Coco Gauff was expected to win a major tennis championship, but the question was when? Outsized expectations didn't make the task of becoming a Gland Slam champion as a teenager easier, especially when there were scores of people who doubted her.
But Coco proved the doubters wrong at age 19. At the U.S. Open, where she used to come as a kid with her parents to watch her idols, Serena Williams and Venus Williams, compete.
Gauff set aside a so-so start and surged to her first major championship by coming back to defeat Aryna Sabalenka 2-6, 6-3, 6-2 in the U.S. Open Final. The crowd was raucous from start to finish.
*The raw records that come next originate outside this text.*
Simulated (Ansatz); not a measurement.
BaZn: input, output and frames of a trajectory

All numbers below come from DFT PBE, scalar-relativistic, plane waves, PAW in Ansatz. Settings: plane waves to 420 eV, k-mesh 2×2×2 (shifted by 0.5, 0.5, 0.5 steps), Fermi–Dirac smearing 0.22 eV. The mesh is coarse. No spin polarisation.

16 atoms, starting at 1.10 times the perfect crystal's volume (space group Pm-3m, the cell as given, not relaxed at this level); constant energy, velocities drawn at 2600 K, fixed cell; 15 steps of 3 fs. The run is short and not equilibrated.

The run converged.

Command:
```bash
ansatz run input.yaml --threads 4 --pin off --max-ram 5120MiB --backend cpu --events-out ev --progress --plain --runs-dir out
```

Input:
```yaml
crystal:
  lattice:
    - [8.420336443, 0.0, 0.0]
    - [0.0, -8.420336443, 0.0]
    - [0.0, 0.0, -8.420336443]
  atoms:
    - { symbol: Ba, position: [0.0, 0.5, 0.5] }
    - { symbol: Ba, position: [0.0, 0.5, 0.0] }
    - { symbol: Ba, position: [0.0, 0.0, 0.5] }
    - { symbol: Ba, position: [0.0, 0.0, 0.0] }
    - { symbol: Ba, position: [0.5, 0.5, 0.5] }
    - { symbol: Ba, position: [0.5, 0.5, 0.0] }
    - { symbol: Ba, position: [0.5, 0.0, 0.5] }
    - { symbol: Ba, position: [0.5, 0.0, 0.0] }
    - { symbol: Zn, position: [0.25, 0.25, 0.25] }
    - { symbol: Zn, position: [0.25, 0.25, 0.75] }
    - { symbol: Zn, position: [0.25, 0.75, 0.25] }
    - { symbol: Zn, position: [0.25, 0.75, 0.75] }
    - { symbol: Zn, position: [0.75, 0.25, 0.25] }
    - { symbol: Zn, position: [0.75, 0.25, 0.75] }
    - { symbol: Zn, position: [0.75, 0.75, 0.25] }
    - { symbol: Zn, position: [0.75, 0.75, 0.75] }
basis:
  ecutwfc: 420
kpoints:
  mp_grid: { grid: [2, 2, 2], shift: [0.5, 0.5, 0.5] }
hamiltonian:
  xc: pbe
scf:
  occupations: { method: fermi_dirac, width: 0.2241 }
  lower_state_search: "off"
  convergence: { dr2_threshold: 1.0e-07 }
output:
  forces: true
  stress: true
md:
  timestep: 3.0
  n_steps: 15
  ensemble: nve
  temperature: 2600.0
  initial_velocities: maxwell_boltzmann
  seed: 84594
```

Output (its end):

When it was over, she shed tears of joy, and when she hugged her parents, they cried, too; Gauff first thanked them and her grandparents and her brothers before receiving a $3 million paycheck, the same amount Novak Djokovic received after winning the men's final. This is the 50th anniversary of when the 1973 U.S. Open became the first major sports event to pay women and men equal prize money; the person who led that effort, Hall of Fame player and rights advocate Billie Jean King, was on hand to award Gauff the check.
"Thank you, Billie," Gauff said, "for fighting for this."
Then, Gauff took the microphone to address anyone who might have questioned if this day would arrive.
"Thank you to the people who didn't believe in me. Like a month ago, I won a (tour) title, and people said I would stop at that. Two weeks ago, I won a (tour) title, and people were saying that was the biggest it was going to get. So three weeks later, I'm here with this trophy right now," said Gauff, who is on a career-best 12-match winning streak. "Tried my best to carry this with grace, and I've been doing my best, so honestly, to those who thought they were putting water in my fire: You were really adding gas to it, and now it's really burning so bright right now."
Gauff, who is from Florida, is the first American teenager to win the country's major tennis tournament since Serena Williams in 1999.